Revisiting: ‘Rome, Open City’, a Cornerstone of Italian Neorealist Cinema
If you have ever found yourself in a world cinema university course or a retrospective on Italian cinema, you have likely seen Rome, Open City (Città Aperta) - one of the most celebrated films of the Italian neorealism movement of the 1940s and early 1950s. Directed by Roberto Rossellini, Rome, Open City was filmed in 1945 and released the following year. The movie is well-known to be the first in Rossellini's War Trilogy, followed by Paisan and Germany, Year Zero. In the nearly eight decades since its release, Rome, Open City's legacy as a work with powerful intentions of depicting the harsh realities of life continues to impact audiences and influence filmmakers worldwide.

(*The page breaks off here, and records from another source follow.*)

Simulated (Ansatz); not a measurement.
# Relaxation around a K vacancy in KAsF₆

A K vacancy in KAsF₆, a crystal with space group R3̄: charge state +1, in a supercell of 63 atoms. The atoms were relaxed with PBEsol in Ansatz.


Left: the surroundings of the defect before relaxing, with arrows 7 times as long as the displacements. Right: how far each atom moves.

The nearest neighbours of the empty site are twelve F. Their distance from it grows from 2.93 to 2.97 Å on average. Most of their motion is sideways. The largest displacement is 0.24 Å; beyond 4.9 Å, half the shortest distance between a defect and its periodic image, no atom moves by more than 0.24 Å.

Filmed in early 1945 before World War II had officially ended, Rome, Open City's narrative is set in the last days of Nazi-occupied Rome before the Allied Powers liberated the city in June 1944. The movie uses a fictionalized story and characters based on an amalgamation of research from first-hand accounts and Rossellini's real-life experiences during the war. Rome, Open City features many characters from all walks of life orbiting Giorgio Manfredi (Marcello Pagliero, an Italian filmmaker who also served as a screenwriter on Paisan), a leader of the National Liberation Committee working against the collaboration of the Italian Fascists and the Nazi regime. Emphasizing the complex interconnectivity of such an array of authentic identities during a time of great tragedy and destruction in modern history, Rome, Open City balances real-world portrayals of the city while utilizing a melodramatic narrative that strikes the universality of human emotion.
As one of the earliest movies of Italian neorealism, Rome, Open City complies with the movement's ideologies through its visual and narrative language, transmitting it to audiences with influential methods that carried the movement to the forefront of world cinema. With filmmaking plainly deprived by the austerity and devastation of a country in wartimes, much of Rossellini's direction in Rome, Open City is informed by its limitations. Only a few studio sets are used throughout the film, with the director instead choosing to shoot on real locations to convey the fierce obliteration of Rome, which was heavily bombed by the Allies throughout 1943 and 1944. As a result, many of the film's scenes are set against the backdrop of the city's crumbling buildings and ruined infrastructure. This priority of on-location shooting would become an essential foundation of Italian neorealism. In addition, Rome, Open City was shot on 35mm film stock that was only available on the black market - resulting in a varied look and texture that mirrors the documentary footage and newsreels taken throughout the war. The documentary feel of Rome, Open City is reinforced through the reliance on natural lighting and, perhaps most notably, Rossellini's decision to cast non-actors in many of the film's roles. Other than Anna Magnani - one of Italy's most celebrated actors of her time - non-professional actors who lived in Rome were used to portray the hardships of living in occupied Italy with absolute first-hand truthfulness.